SELECT data first then UPDATE using clustered index or UPDATE directly?-CodePudding

There's table (in SQL SERVER) which have high concurrent access (Ex: Transactions), but I need to update some data in this table. But when filtering data that needed to update, there's no indexes associated with that column(s).
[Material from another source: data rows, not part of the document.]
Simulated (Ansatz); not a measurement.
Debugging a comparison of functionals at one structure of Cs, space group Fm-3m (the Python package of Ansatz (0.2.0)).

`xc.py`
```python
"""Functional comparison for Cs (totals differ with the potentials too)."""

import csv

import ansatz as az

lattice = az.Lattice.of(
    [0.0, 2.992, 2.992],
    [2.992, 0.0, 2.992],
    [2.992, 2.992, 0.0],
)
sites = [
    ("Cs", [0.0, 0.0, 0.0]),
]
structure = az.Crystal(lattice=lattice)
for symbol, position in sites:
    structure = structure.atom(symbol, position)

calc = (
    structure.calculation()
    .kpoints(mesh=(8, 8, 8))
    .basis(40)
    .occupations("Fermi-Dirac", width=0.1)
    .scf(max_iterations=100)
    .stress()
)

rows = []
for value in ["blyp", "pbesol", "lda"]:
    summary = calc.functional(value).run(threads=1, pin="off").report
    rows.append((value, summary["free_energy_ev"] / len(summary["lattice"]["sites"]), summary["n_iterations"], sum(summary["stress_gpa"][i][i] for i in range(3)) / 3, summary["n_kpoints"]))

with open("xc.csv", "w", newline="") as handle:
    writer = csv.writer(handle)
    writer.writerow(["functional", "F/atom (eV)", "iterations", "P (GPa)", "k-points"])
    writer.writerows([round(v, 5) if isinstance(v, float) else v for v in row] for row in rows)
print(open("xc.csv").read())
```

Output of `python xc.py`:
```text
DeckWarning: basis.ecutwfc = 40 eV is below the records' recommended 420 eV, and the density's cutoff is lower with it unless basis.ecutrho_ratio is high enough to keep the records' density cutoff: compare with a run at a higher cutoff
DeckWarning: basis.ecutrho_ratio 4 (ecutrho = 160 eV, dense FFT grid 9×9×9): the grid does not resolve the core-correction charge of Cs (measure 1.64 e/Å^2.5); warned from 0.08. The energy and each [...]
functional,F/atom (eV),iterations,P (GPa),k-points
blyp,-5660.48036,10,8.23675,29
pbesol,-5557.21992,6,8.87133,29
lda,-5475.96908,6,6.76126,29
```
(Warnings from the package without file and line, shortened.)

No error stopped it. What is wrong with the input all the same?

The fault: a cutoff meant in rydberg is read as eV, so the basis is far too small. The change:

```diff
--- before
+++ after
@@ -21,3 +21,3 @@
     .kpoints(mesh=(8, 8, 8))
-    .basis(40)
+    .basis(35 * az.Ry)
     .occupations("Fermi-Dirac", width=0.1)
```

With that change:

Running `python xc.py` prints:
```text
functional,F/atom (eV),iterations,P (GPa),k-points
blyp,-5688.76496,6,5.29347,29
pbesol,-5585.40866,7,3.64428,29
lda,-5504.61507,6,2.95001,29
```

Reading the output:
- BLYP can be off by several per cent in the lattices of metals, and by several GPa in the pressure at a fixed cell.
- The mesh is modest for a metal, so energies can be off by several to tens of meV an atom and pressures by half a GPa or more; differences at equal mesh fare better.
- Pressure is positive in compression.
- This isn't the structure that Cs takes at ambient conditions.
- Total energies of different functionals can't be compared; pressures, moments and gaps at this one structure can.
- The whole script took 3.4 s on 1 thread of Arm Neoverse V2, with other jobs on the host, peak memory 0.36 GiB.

What would be the best approach for minimum Table/ Rows lock time?

Approach 1:

DECLARE @vt_TxnIds TABLE
(
    [Id] INT
)

/** Filter the required data first **/
INSERT INTO @vt_TxnIds
SELECT TXN.[Id]
FROM [Transactions] TXN WITH (NOLOCK) -- NOLOCK is fine in this case
LEFT JOIN [Account] ACC WITH (NOLOCK) 
    ON ACC.[Id] = TXN.[AccountId] AND
        ACC.[IsActive] = 0
WHERE TXN.[Status] = 1 -- This column is not indexed
    AND ACC.[Id] IS NULL

/** Then update by clustered Index **/
BEGIN TRAN; 

UPDATE [Transactions]
    SET [Status] = 5
WHERE [Id] IN ( -- [Id] is clustered index
    SELECT [Id]
    FROM @vt_TxnIds
)

COMMIT;

Approach 2:

BEGIN TRAN;

UPDATE TXN
    SET TXN.[Status] = 5
FROM [Transactions] TXN
LEFT JOIN [Account] ACC WITH (NOLOCK)
    ON ACC.[Id] = TXN.[AccountId] AND
        ACC.[IsActive] = 0
WHERE TXN.[Status] = 1 -- This column is not indexed
    AND ACC.[Id] IS NULL    

COMMIT;

I'm not considering about the execution time. For example in my case, it's okay that whole query take 15 seconds but table/ rows locked for 5 seconds. Rather than whole table locked for 10 seconds and query also take 10 seconds.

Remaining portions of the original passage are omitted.